Kick-Ass

Review by Matt Bochenski @MattLWLies

Directed by

Matthew Vaughn

Starring

Aaron Taylor-Johnson Chloë Grace Moretz Nicolas Cage

Anticipation.

Emerged from relative obscurity with a sneak peak that sent the crowds crazy at Comic-Con in 2009.

Enjoyment.

Sexy, violent, sharply scripted and brilliantly performed, Kick-Ass is a breath of fresh air.

In Retrospect.

With Edgar Wright’s Scott Pilgrim on the way later this year, Kick-Ass may be a harbinger of things to come.

Sexy, violent, sharply scripted and brilliantly performed, Matthew Vaughn’s comic book romp is a breath of fresh air.

It wasn’t a dying planet that created the superhero. It was rage and frustration, displacement and anxiety, inadequacy and fear. The comic-book was a fortress of solitude, but Ellis Island – not Krypton – was its spiritual home; the gateway to America for a generation of immigrants whose sons would reinvent themselves in the rippling red capes of extraordinary men.

But panel by panel, hero by hero, movie by movie, the fantasy of power has become a reality for the comic-book industry. In the last decade, as its mutation has been fuelled by the super serum of box office dollars, those artists and writers who imagined the world of tomorrow have been replaced by studio executives fixated on today.

They have given us the Golden Age of comic-book adaptations, but the factory franchises of Marvel and DC are no longer the creative engines of the comic-book community. Independent comics have emerged, providing a platform for characters and ideas unmoored from the mainstream.

Slowly, both the publishers and the film studios have come to realise that there is an appetite for comic-book cinema beyond the costumed crusader. But the superhero remains the preserve of the big budget blockbuster. Like the characters themselves, the independent superhero movie remained a figment of the imagination – an impossibility. Until now.

Because writer Mark Millar and director Matthew Vaughn have combined to create a film that breaks the rules. A superhero movie conceived outside the studio system for just $30 million. A comic-book adaptation that’s both deadly serious and light of touch. An inventive, destructive, serenely psychotic movie that gets being very, very wrong so very, very right. And it, too, has a secret identity: hidden within the blood, the violence, the bullet smoke and broken bones is the most riotously enjoyable superhero movie you’ll ever see.

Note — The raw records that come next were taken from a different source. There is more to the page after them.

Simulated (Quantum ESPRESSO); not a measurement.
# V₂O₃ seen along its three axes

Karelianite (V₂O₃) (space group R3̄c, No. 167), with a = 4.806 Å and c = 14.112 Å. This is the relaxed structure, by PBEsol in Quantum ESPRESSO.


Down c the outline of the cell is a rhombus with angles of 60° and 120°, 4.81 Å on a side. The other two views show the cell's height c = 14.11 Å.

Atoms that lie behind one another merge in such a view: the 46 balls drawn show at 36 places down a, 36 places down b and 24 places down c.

Kick-Ass is rebuke, riposte, satire and love-letter rolled into one. With its bubblegum colours, its knowing wit and pulsing soundtrack, this is Millar’s answer to the ponderous mythology of the modern superhero.

Kick-Ass may self-consciously evoke classic comic-book archetypes, but in cranking up the sex and violence, and toning down the self-importance, Millar has avoided the vogue for ‘maturity’ embodied by Watchmen and The Dark Knight, and recreated the spirit of pure teenage delight that comics at their best indulge.

Dave Lizewski (Aaron Johnson) is an ordinary kid at an American high-school whose only super power is being invisible to long-time crush Katie Deauxma (Lyndsy Fonseca). Along with best friends Todd (Evan Peters) and Marty (Clark Duke), Dave’s life revolves around comics and videogames. But Dave has grand ambitions – when he’s not vigorously jerking off to his well-endowed English teacher, Mrs Zane, he’s dreaming of becoming a superhero. All it takes, he says, is the perfect mixture of naivety and optimism. One bright green wetsuit with gold trim later, a legend is born.

With the advice of his unsuspecting friends ringing in his ears (“Dude, if anybody did it in real life, they’d get their ass kicked!”), Kick-Ass hits the streets. But after a back alley showdown with a pair of thugs, it quickly becomes clear to both Lizewski and the audience that we’re not in Smallville anymore.

Nor is Kick-Ass the only masked avenger in town. Costumed maniac Big Daddy (Nicolas Cage) and his daughter Hit Girl are jacking the shipments of drug kingpin Frank D’Amico (Mark Strong). As the heroes’ paths cross in an increasingly crowded New York City, D’Amico and his troubled son Chris (Christopher Mintz-Plasse) prepare to send their own message to the costumed community.

Beginning with a trumpet riff that evokes John Williams’ legendary Superman theme, only to segue into the horrible crash landing of an Armenian schizophrenic, the film’s pre-credits sequence perfectly captures a tone of arch black humour that treads a fine line between the old and the new, the expected and the unpredictable.

Kick-Ass is indebted to the comic-book clichés that allow Vaughn to sketch out his characters in cinematic short hand. His allusions to classic superheroes (Superman; Peter Parker; Big Daddy’s ersatz Batman costume; Lizewski’s own reaction to an X-ray of his re-engineered body – “Dude, I look like frikkin’ Wolverine!”) tell us everything we need to know about our protagonists’ self-perception. They’re also a mark of the film’s confidence: Vaughn has seen the same superhero movies as us; he shares our expectations, and he knows how to confound them.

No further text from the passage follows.